These are the words that have given Jan Amos Comenius a reputation in the history of educational thought. Hailed as a modern thinker; Comenius is honored by many for his insights into the learning process and methods of teaching that are suitable to it. Yet his contributions can only be analyzed properly within the framework of the 17th century, which has been characterized as an “age of science.” Comenius was a man of two worlds. He was medieval in some ways, modern in others; his originality shines in several instances, yet he reflects prevailing opinions, ideals and common sense that can be found in numerous other writers. Comenius was foremost a schoolmaster; his practical efforts in school reform and curriculum development earned him his status and shaped his theorizing on education. The study of this man’s educational ideas is a worthy venture, because several centuries of intellectual ferment flow into his thought and pass on to several more centuries of educational innovation.

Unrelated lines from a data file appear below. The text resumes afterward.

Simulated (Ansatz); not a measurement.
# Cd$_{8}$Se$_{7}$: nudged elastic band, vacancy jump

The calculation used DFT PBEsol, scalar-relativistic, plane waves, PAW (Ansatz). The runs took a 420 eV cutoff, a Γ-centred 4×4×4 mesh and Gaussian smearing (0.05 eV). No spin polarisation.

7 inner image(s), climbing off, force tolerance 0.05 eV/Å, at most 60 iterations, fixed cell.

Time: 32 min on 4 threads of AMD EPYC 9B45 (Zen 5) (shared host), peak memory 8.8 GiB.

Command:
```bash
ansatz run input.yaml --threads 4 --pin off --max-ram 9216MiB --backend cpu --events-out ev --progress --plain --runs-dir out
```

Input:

Comenius stood firmly within the tradition of Renaissance humanism and of the Protestant Reformation, although he, like many others, was disappointed in some of the fruits of these movements. The scientific and literary humanism of the Renaissance was a reaction against the dead orthodoxy of medieval scholasticism. It liberated man’s reasoning capacities from the straitjacket of Aristotelian physics and logic, which had been married to Christian doctrine and stifled all exploration of the natural world.

Thus, in education, the humanists gave birth to the classical liberal arts curriculum. Greek and Latin were the primary subjects, and they were read with a new enthusiasm, perceived as the highest expression of the human spirit. Other disciplines were also important, especially mathematics, art, and the study of the natural world, astronomy in particular. Physical training once again found its way into the curriculum of many schools. Such an education would produce a cultured gentleman, a well-rounded person in whom knowledge and virtue would mix perfectly.

But by the 17th century, Renaissance humanism had begun to go the way of medieval scholasticism before it, degenerating into a rigid orthodoxy. Too absorbed with assimilating the learning of the ancients, the humanists could not focus on the proper questions for extending knowledge. The past had become excess baggage that slowed down any intellectual progress. The Protestant Reformation had also lost its driving force of evangelical zeal and dissolved into warring political factions grasping for territory to control and crushing all those within who would not conform.

This demise was reflected in the schools. A few classical authors dominated the curriculum and religious teaching had devolved into sterile catechisms. Luther’s initial interest in universal education had withered and any quality education that did exist was reserved for monarchy and aristocrats. The general populace remained largely illiterate.

An important figure in the transition from Renaissance thought to a more scientific perspective, and who probably influenced Comenius more than anyone else, was Francis Bacon (1561–1626). In many ways, Comenius was a popularizer of Baconian thought in continental Europe. Bacon, like Comenius, was a humanist but one who grapsed the need for a fresh look at the universe without the presuppositions of classical thought. This fresh look was obtained by an inductive method of scientific investigation. Observation of the environment would yield reliable ideas about the universe. By studying nature firsthand, man could find that unity of all knowledge and gain a mastery over nature.